With the finish line in sight, national union leaders and labor-endorsed candidates fired up union volunteers Saturday in South St. Paul, urging them to keep working to turn out labor voters for the midterm election Nov. 6.
“We’ve got 10 days until the day that will determine the direction of our nation,” AFSCME Secretary-Treasurer Elissa McBride told over 150 people ready to knock doors in St. Paul and nearby suburbs. “We’ve got a lot of work to do.”
McBride was one of two national labor leaders who traveled to Minnesota for the weekend campaign push. Political strategists are closely watching congressional races here that could be pivotal in determining control of Congress for the next two years.
“The reason we came in from Washington, D.C. is because all eyes are on Minnesota right now,” AFL-CIO Secretary Treasurer Liz Shuler, the nation’s second highest ranking labor leader, said.
Several candidates running with labor support in key races joined the rally.
U.S. Sen. Tina Smith is running to keep the seat she’s held since being appointed by Gov. Mark Dayton to replace Al Franken. Smith thanked union volunteers for getting more voters to the polls.
“We have a job to do in this democracy, and that is to participate,” she said.
Angie Craig is running “to make Jason Lewis a one-term congressman,” she said, in Minnesota’s 2ndCongressional District. Craig lost the third-closest U.S. House race in the country two years ago. She scored a standing ovation from volunteers when she said Congress should amend federal labor law to make right to work illegal.
“If you want to make America great again, you make unions great again in this country,” she said.
Both Smith and Craig are getting a boost from the Labor 2018 campaign, which has union volunteers reaching out to working Minnesotans at their front doors, on their phones and on social media. Since August, volunteers with the St. Paul Regional Labor Federation – just one of six regional labor bodies in the state – have attempted over 80,000 direct contacts with union members, retirees or their family members.

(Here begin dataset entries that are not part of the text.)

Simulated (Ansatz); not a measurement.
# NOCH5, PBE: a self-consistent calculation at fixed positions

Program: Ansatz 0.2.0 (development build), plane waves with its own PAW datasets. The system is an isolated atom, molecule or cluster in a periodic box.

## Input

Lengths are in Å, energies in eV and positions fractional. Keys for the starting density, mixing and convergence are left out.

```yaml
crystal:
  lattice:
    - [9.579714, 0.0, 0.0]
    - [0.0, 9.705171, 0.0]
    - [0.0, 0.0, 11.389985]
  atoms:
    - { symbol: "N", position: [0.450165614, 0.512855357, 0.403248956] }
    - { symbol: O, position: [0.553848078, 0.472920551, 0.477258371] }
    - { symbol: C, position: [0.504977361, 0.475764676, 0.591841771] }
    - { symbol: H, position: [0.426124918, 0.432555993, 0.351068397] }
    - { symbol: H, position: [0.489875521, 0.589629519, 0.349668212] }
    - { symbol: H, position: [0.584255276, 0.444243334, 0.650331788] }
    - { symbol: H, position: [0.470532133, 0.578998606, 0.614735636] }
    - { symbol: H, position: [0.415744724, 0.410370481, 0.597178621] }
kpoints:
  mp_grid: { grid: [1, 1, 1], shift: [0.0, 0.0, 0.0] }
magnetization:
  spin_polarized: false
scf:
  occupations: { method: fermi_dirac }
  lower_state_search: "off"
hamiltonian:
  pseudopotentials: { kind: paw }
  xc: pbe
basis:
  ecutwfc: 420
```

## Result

Labor 2018 is the most ambitious political push the state’s unions have ever attempted, and it’s tapping into enthusiasm among union activists, women voters and others who have had Nov. 6, 2018, circled on their calendars since Trump took office.
The Labor 2018 campaign’s top priority is electing Tim Walz governor. Walz’s running mate, state Rep. Peggy Flanagan, attended the rally, hosted by United Food and Commercial Workers Local 1189.
“Let’s be the wave for Walz,” McBride urged volunteers. “Let’s be the workers’ wave, the women’s wave.”